Narcissists will leave you emotionally drained and exhausted. You might be wondering why this is happening and why narcissists are so exhausting.
As I discussed in my previous episodes that narcissists are extremely manipulative, they lack empathy and feel that they are superior to other people. When you are in a relationship with the narcissist you can never relax, and it feels like you are walking on eggshells. The reason being is the continuous arguments with the narcissist which leaves very confused and mentally fatigued. You will be thinking over and over again about the situation to the point where it exhausts you. You might even be overthinking how to speak to the narcissist and how to approach him or her because you are afraid of the narcissistic lash out on you which again leaves you so drained.
If you have any small criticism towards the narcissist even if you did not mean to. It is considered for the narcissist as if you are attacking him or her. The narcissist will consider you as an enemy and will fight you. If you respond trying to explain yourself, you might even anger the narcissist more. The narcissist will start his or her tactics against you from silent treatment to enablers. I discuss more about enablers and how the narcissist provokes you in my previous episodes. I also what happens when the narcissist breaks up with you. I will put the links down below for you to check it out.
The narcissist will leave you no option but to have to always defend yourself. You are constantly trying to deal with the injured self of the narcissist as if you are dealing with a child with tantrums. This could be for any harmless little things for example saying hello to someone or if someone phoned to check on you from family and friends. You are trying your best to do nice things or not aggravate the situation and yet this will never work well with the narcissist. It will leave you questioning yourself about what you said or what you did or didn’t even do. This kind of mental manipulation and blame is exhausting which will leave you mentally drained and fatigued.
In addition to all that is the narcissist does not respect your boundaries. The narcissist will always disrespect them and no matter what you say to them. If you defend your boundaries and what is acceptable to you and what is not to the narcissist you will be ignored. This is alone is so difficult and exhausting when someone doesn’t listen to you nor respect your boundaries. Narcissist never feel shame nor remorse for his or her actions.
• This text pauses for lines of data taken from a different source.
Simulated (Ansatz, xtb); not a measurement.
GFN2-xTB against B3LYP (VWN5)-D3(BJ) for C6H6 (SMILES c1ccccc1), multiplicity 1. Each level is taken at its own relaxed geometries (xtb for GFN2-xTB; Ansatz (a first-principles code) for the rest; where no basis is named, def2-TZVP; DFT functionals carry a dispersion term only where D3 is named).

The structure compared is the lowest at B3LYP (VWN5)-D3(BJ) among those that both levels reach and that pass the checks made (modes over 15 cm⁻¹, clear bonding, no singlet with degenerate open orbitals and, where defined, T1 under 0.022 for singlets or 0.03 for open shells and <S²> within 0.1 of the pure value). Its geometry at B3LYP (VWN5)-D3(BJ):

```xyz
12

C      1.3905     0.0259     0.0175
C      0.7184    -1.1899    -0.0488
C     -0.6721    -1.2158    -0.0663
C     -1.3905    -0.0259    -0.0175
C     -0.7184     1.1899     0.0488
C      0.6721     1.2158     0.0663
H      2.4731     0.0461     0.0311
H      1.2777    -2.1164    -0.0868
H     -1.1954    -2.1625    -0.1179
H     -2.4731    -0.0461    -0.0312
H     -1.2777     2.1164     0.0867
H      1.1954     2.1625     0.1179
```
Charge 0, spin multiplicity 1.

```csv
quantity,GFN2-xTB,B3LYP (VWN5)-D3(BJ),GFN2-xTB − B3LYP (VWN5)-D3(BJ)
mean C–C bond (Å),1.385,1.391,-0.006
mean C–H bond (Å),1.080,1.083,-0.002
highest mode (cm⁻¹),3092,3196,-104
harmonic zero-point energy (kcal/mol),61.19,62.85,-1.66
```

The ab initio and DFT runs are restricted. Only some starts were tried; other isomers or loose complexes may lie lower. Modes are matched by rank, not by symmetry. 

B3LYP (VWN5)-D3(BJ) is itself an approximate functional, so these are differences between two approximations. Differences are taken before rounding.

Also, if you tell the narcissist a secret or if you wish to have a private life the narcissist will violate that. if you did not do what he or she says they will share your secrets or make up dirty lies about you to everyone to turn people against you. As well as the narcissist family where one parent or both are narcissists. You will be living in hell; the parent will enable the narcissistic behaviour and will make excuses for the abuse. It is a constant drama within the family, and it is always someone else’s fault. Such a dysfunctional family is delusional and have a high sense of entitlement. The narcissist will try to bring you down and make remarks that you are lucky to be with him or her. The grandiose way that the narcissist perceives himself or herself is unimaginable plus his or her delusions of reality. Therefore, you are overwhelmed with such demands and fake life and the narcissist fantasy. You will be struggling with the narcissist to see reality. The narcissist will never relate to you in any way. you might even be called crazy or unreasonable. If you try to tell the narcissist about what is going on and is happening, he or she will perceive it as an attack from you. It is never enough with the narcissist. This will make you feel trapped and humiliated.
Additionally, if you engage in the narcissist smear campaign you will experience that the narcissist twisted, lied, and made-up stories to make you look like a bad person and a narcissist is a good person. People may start to shame you and blame you. Remember if people who are involved are good people, they will talk to you to get your side of the story and think about everything. All that is happening is energy-draining and will exhaust you.
The bottom line is that no matter what you do to the narcissist still not enough. Acknowledge the red flags in the relationship with the narcissist. It is not okay to be disrespected or manipulated at all. It is not okay to live your life as if you are riding a roller coaster. It is not fair for you to be emotionally and physically exhausted by the narcissist. Remember that You will never have a stable life with the narcissist. Not to mention that life with the narcissist can be difficult and you want someone who supports you and make you follow your dreams. Not draining you emotionally and mentally.